This is an archive of the discontinued LLVM Phabricator instance.

[AMDGPU] Always expand ext/insertelement with divergent idx
ClosedPublic

Authored by rampitec on May 15 2020, 1:38 PM.

Details

Summary

Even though series of cmd/cndmask can produce quite a lot of
code that is still better than a loop. In case of doubles we
would even produce two loops.

Diff Detail

Event Timeline

rampitec created this revision.May 15 2020, 1:38 PM
Herald added a project: Restricted Project. · View Herald TranscriptMay 15 2020, 1:38 PM
arsenm added inline comments.May 18 2020, 7:53 AM
llvm/lib/Target/AMDGPU/SIISelLowering.cpp
102–106

I would invert this and rename it. How about -amdgpu-use-divergent-register-indexing, default false?

9542–9545

GlobalISel needs the compare and select path implemented

rampitec updated this revision to Diff 264665.May 18 2020, 9:49 AM
rampitec marked 2 inline comments as done.

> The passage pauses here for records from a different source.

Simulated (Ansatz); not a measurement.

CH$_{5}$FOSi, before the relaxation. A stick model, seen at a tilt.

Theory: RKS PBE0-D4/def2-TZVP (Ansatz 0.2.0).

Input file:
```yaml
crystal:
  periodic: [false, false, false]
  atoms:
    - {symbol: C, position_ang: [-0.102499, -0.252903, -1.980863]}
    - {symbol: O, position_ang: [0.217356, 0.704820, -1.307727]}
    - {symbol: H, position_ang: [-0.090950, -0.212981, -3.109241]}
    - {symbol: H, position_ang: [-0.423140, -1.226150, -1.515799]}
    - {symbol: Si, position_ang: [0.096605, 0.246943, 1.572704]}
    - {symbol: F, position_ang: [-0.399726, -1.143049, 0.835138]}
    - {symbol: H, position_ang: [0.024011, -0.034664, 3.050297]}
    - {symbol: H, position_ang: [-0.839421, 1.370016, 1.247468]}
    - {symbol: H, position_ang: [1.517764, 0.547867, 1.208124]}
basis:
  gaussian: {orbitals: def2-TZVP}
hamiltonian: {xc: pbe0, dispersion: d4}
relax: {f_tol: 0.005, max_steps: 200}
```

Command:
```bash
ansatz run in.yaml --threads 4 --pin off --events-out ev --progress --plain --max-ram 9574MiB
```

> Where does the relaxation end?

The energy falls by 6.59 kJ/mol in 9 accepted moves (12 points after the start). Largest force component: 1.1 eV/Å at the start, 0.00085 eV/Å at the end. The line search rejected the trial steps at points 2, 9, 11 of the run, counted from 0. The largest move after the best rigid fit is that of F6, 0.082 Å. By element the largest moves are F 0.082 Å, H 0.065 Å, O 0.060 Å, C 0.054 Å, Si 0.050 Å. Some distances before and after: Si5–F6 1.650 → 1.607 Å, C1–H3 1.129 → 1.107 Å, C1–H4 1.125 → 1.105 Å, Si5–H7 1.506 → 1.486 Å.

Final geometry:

Inverted the option as suggested.

rampitec added inline comments.May 20 2020, 12:01 PM
llvm/lib/Target/AMDGPU/SIISelLowering.cpp
9542–9545

Yes, although that is a separate issue. GlobalISel also needs to work with non-power of two vectors for movrel. Yet another piece of work is to tune the limits, they seem to be suboptimal at least for doubles.

arsenm accepted this revision.May 20 2020, 3:28 PM
This revision is now accepted and ready to land.May 20 2020, 3:28 PM
This revision was automatically updated to reflect the committed changes.